How Monday to Friday Jobs Starve Creativity
- Courtenay May
- 2 days ago
- 2 min read
I recently left my automotive career as a service advisor. A career that I never anticipated having, which I simply stumbled upon. After 9 years, I was slow to fully learn the weight a job like this can take on your creative edge. There is always that dream of becoming a full-time artist, which arguably is not always sustainable. But when a job ultimately just pays the bills and exhausts so much energy, it is hard not to wonder if the money is worth the sacrifice of passion that it takes away from you.
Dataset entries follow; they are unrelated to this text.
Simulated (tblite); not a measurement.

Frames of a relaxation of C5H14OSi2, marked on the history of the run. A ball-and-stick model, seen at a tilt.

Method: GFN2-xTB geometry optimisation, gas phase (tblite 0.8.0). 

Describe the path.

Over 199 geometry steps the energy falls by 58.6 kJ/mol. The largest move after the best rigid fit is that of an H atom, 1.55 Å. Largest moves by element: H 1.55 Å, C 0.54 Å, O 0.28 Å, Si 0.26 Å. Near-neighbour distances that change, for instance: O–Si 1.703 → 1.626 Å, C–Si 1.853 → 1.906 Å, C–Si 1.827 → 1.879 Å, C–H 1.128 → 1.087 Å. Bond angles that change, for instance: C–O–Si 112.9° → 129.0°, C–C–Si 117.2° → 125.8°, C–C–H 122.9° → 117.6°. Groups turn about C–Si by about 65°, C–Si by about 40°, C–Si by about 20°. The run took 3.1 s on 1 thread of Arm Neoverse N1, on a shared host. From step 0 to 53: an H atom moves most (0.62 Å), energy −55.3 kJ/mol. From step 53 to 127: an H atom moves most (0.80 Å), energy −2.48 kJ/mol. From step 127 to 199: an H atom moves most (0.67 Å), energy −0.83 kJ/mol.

Artists sometimes end up where we don't belong because the arts are infamous for not being valued enough. We sacrifice what we are passionate about for stability and certainty. But in a way, you end up with one foot out the door, as you are not following your heart and purpose. What the Japanese call Ikigai is a principle that I seem to always come back to — what you love, what you're good at, what makes money, and what brings joy. It is your purpose for living. So when you actively choose comfort and convenience over what ultimately gives us purpose and happiness, we lose a part of ourselves. And we lose what we love.
That is why I am walking away from my career in automotive. After a month of not working, I find myself closer to home and closer to what I love — my writing, my art, and my creative edge that had been lost. Of course it was always there, but it was not fully present or realized. This is not to say art is my only direction. I will continue back to university and finish the last year I never completed. Toward a direction that leads to helping people and giving back. Because sometimes even what is easy becomes hard and leads you back to that harder path — the path of self-fulfillment and service to others.
I hope I can create more art and have more energy to put that part of myself into something worth creating, not something that just pays the bills.